John Wright with the Montreal Royals in March 1946 (National Baseball Hall of Fame Library)
By Cary Osborne
Though John Wright, the second black player ever signed to a baseball contract, never made the Major Leagues, his signing further represented the vision of Branch Rickey and the progressive thinking of the Dodgers. And it was another step in the integration of baseball.
A right-handed pitcher with the Homestead Grays of the Negro Leagues, Wright signed with the Dodgers’ farm team, the Montreal Royals, almost three months to the day after Jackie Robinson on October 23, 1945.
The headline in the Brooklyn Daily Eagle on January 29, 1946 (click image above right to enlarge) read: “Dodger Farm Signs 2d Negro Player.”
Wright, a native of New Orleans, played 10 seasons in the Negro Leagues. The Brooklyn Daily Eagle noted that Wright had faced big-league competition, including the Dodgers, while pitching for a Navy team prior to 1945.
Despite his experience and accomplishments, including a 2.55 ERA in 141 1/3 innings for Homestead in 1943 (according to Baseball Reference), Wright was seen by some as a player whose role was to keep Robinson company.
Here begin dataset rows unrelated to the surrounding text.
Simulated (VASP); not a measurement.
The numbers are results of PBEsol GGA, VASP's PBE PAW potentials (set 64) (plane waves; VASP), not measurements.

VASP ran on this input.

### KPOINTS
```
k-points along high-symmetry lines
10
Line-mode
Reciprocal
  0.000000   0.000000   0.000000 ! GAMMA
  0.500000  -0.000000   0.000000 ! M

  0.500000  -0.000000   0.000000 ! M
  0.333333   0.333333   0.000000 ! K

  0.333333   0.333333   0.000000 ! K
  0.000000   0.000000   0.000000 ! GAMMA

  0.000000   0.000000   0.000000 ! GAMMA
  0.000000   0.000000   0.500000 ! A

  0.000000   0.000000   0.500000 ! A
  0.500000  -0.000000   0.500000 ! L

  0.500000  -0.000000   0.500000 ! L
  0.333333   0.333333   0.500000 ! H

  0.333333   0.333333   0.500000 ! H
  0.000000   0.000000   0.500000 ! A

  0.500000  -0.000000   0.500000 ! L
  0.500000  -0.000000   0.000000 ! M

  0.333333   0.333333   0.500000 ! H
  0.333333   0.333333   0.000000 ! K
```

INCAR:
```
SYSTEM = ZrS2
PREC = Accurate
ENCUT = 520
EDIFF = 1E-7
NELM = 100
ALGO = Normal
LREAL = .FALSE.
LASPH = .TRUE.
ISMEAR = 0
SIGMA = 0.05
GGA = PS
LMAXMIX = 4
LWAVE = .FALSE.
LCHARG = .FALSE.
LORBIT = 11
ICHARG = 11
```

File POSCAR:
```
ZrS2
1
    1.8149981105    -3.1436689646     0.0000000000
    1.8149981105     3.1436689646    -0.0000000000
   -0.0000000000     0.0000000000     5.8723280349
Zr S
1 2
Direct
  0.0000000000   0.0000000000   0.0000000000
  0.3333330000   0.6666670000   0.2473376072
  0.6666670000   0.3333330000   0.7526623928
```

“John Wright, the pitcher who is to keep Jackie from growing homesick for his own race …” started a sentence in a March 2, 1946 Brooklyn Eagle article.
Wright was Robinson’s teammate in Montreal at the beginning of the 1946 season and faced the same discrimination as the legendary figure. Another article mentioned that some Montreal exhibition games had to be cancelled in April 1946 because some cities had regulations against “mixed athletic competition.”
Wright was in the Dodger organization just one year. In 1947, he was back in the Negro League pitching for the Grays.
Wright died in 1990, reportedly at the age of 73. Though he didn’t make the impact that his former teammate did, Wright has a place in baseball history.